However, because of the resistance of my skin, my body did not assume much amperage. Doesnt thisd support the fact, that amperage is the killer and not voltage?

Reply to
Mr. J D

It depends on the path. If it's through your heart, 5 ma is enough.

Al

Reply to
Al

It is the current that can be delivered, not the voltage, that kills. The current will depend entirely on the conductivity/resistivity of your body. Your tongue is particularly conductive, hence the 'interesting' tingle on your tongue when you lick a 9V battery. For most people, voltages above 80 or so can become lethal if the source can supply 'unlimited' current.

Reply to
martin.shoebridge

And that's why smart guys keep one hand in their pocket when working with potentially lethal voltages.( TV's especially!)

Reply to
martin.shoebridge

Yes. not only that, but if to never touch a pontential voltage source with your palm. It is always best to touch with the nuckle side of the hand. By doing this, your hand wont contract and grip the wire.

Reply to
Mr. J D

Duh.

Reply to
Homer J Simpson

Urban legend. It didn't happen.

You believe CNN?

John

Reply to
John Larkin

I believe CNN more than Fox news. Now that is not to say that I found their story that mention 1 micro amp could kill you a little misleading.

Reply to
Mr. J D

CNN doesn't know a milliampere from a microampere, or a kilowatt from a kilowatt-hour.

John

Reply to
John Larkin

The question is misconceived -- sort of like "What do you need to breathe, air pressure or air flow?"

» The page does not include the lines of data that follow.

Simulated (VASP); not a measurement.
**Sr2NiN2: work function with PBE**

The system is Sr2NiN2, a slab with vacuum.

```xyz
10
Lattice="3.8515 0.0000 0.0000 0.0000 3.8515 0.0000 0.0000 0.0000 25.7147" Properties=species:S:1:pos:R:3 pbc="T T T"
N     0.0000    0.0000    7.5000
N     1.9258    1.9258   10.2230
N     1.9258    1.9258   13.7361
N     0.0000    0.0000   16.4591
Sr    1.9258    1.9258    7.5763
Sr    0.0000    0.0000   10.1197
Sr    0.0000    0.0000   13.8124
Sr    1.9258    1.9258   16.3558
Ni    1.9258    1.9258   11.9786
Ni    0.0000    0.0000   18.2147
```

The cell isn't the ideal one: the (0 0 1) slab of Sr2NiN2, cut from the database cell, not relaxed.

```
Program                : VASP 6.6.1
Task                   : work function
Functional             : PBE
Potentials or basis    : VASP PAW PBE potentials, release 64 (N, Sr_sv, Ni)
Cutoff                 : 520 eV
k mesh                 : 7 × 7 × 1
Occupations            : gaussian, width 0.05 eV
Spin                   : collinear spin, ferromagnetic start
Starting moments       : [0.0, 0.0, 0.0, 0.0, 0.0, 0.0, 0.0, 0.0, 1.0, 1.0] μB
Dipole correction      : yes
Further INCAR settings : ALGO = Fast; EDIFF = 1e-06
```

Voltage is a force, like pressure. It is the force that makes current flow. It can be present even when no current is flowing (like the pressure of compressed air in a tank when none of it is leaking out).

Voltage, when it meets conductance, causes current to flow. Current = amperage = zillions of electrons per second. (An amp is some huge, fixed number of electrons per second.)

We normally express conductance as resistance, which is its reciprocal:

Zero conductance = infinite resistance

Zero resistance = infinite conductance

In between, resistance is measured in ohms.

The human body has a certain resistance. Electric current flows through it in proportion to the voltage applied.

Current is the killer, *but* this current is *caused* by voltage.

That is:

Nothing happens to you if no current flows through your body.

Current cannot flow without a voltage to cause it.

If you connect your body to something with a high enough voltage, a significant current will flow. "High enough voltage" is usually reckoned as about 30 to 200 volts depending on how you make contact (e.g., dry skin vs. broken skin).

See? All this physics stuff (Ohm's Law) isn't just a dry abstraction. It is a vitally important description of how something works.

Reply to
mc

Now in more detail...

No. The amount of amperage that it CAN provide has NO effect unless it is actually providing it!

A power supply normally tries to put out a constant voltage, delivering as many amps as will flow through the load resistance.

Most power supplies will be damaged if the load has very low resistance and the power supply tries to deliver more amps than it safely can. That's what the "amperage it can provide" means.

Some power supplies have current limits and will simply decrease the voltage if they cannot maintain the normal voltage while delivering the amps demanded by Ohm's Law.

A few power supplies, such as neon sign transformers, have a high resistance built into the power supply to limit the current that will flow to a very small amount.

1 microamp can kill you if it flows directly through the heart muscle. Normally, lethal current is much larger, some tens of milliamps. The current from the Taser is limited to a very small amount.

Well, as I sometimes say to people I'm tutoring, "You can't understand it without understanding it." You can't think about volts and amps without knowing what they *are* and how they *work*. That's what the physics of Ohm's Law is all about. "Volt" and "amp" need to become more than just words to you.

Reply to
mc

If you test for voltage that way, My condolences - RIP.

Reply to
James Thompson

Typically. It's not voltage that's the killer though, it is indeed current.

That's why I included a caveat in my reply stating caution about contacting

*bare flesh* as opposed to skin. The resisitivity is very different.

Graham

Reply to
Eeyore

Would you mind asking your silly questions elsewhere ?

Graham

Reply to
Eeyore

Also don't wear rings.

Graham

Reply to
Eeyore

Some ppl believe Fox ! Far scarier !

Graham

Reply to
Eeyore

40 mA is where it starts getting dodgy.

Graham

Reply to
Eeyore

"There is more than one way to skin a cat!" a) To get your heart into fibrillation you need through it ~9V at about >=50uA and in such timing that it confuses the timing of nervous system. That's why you work with one hand in your pocket when near such systems. b) To "cook" you to crisp you need energy. As your body resistance decreases under the influence of voltage more and more current flows through it, so if the source can supply enough you become "well done" in few seconds.

Have fun

Stanislaw Slack user from Ulladulla.

Reply to
Stanislaw Flatto

Summing this up even more pointedly:

Volts and amps do not go around separately from each other. They are not two independent variables. One of them, along with resistance, is the cause of the other.